And make no mistake, becoming a Hall-of-Famer would be a most magical moment for Trammell. But the Tigers legend finds himself conflicted, too – given that 10-person ballot, stunningly, doesn't include his long-time double-play partner, Lou Whitaker.
Let's take that back. He's not that conflicted. When asked recently, during a lengthy conversation with The Detroit News, if he could get the call next month or wait two more years until Whitaker is eligible to get on the ballot – thus creating the possibility of the two of them being enshrined like they played, side by side – Trammell really didn't hesitate.
"My dream has always been to go in together, and I stand by that," Trammell, now an adviser in the Tigers' front office, said shortly after arriving home in California following a work trip to the ballclub's Dominican Republic academy. "To me, that would the ultimate story.
"The two of us together is a better story than one or the other. That's kind of how I always viewed that. I've been saying that for years. I think that's a darn good story, one of the better ones.
"Two guys who played together for 19 years at the major-league level, and stayed with one team their whole careers, and by the way did pretty darn good themselves – that's just my dream. I'm entitled to my own thoughts. That would be so cool."
Trammell, 59, and Whitaker, 60, made their major-league debuts together, in the same game – the nightcap of a doubleheader at Fenway Park in Boston on Sept. 9, 1977. Whitaker had three hits, Trammell had two, and their careers were off and running.
For the next 19 seasons, they formed the longest double-play combination in baseball history, and combined to win seven Gold Gloves and seven Silver Sluggers, and make 11 All-Star teams, while leading the Tigers to the 1984 World Series.
At the peak of their careers, they compared favorably to contemporaries like Cal Ripken, Ozzie Smith and Barry Larkin, Joe Morgan, Ryne Sandberg and Roberto Alomar – all easy Hall-of-Famers.
Yet, for whatever reason, Trammell didn't sniff election in his full run, 15 years, on the writers' ballot, and Whitaker, inexcusably, didn't even get the 5 percent necessary to see a second year on the ballot, falling off after one year, in 2001.

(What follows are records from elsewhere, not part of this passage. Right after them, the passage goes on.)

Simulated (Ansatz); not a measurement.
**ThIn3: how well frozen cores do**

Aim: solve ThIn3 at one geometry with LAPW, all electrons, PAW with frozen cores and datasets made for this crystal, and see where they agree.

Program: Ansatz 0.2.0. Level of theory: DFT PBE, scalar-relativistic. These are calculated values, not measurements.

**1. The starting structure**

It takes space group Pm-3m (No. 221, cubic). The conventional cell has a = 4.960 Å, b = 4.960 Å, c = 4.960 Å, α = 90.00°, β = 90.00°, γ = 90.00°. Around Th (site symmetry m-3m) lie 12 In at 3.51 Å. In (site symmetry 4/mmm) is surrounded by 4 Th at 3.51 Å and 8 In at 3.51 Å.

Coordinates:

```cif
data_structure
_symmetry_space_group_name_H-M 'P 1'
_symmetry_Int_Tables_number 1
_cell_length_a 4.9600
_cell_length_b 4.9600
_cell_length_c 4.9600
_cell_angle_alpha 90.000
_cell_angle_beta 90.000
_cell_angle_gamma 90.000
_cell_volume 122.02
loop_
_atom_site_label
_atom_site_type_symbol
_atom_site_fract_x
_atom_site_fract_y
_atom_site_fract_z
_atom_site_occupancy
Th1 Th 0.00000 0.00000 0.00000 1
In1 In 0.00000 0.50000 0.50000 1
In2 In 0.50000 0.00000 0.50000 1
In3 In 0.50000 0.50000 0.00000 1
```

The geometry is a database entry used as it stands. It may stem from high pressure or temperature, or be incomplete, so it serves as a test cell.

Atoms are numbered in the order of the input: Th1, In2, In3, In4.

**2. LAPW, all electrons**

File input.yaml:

That's why the veterans committee was created, as a second-chance catch-all – to fix the mistakes of the writers. Trammell is getting his first second look, along with another Tigers legend, Jack Morris; former Michigan State star Steve Garvey; Southfield native Ted Simmons; and Tommy John, Don Mattingly, Marvin Miller, Dale Murphy, Dave Parker and Luis Tiant. All are players except Miller, the late players-association chief who is largely credited with the salary bonanza.
‘I thought it was a lock’
The Historical Overview Committee, made of up 11 current and former baseball writers – it's a different committee than those who will vote on the actual ballot next month – were limited to 10 names on the ballot. Those who responded to inquiries from The News said Whitaker's candidacy was discussed at length, but fell short among a deep pool of candidates. At least, this time anyway.
"I'm disappointed. I don't know the reasons and all that," Trammell said of Whitaker's exclusion. "I just thought it was a lock. I did. That's how I viewed it.
"I do know when you start to look and analyze it, it's not as easy. Every player that's on there has been a darn good player for a long period of time, as Lou has. I don't know who you knock off. I don't have the list in front of me. I just know for Lou, I'm disappointed to say the least."
There are four committees that have been spawned from the old veterans committee – Modern Era (1970-87) and Today's Game (1988-present), both of which are voted on twice every five years; Golden Days (1950-1969), which is voted on once every five years; and Early Baseball (1871-1949), which is voted on once every 10 years.
That means Whitaker could be on the ballot when Modern Era comes up for a vote again in 2019.
The question is, will Trammell be on the ballot? Many baseball experts, including noted Hall-of-Fame numbers cruncher Jay Jaffe (he calls Trammell one of the "most underrated shortstops in modern baseball history," and Whitaker's exclusion "a cruel joke") consider Trammell the best pick among the current crop of 10 up for consideration – a notion that surprises the famously humble Trammell.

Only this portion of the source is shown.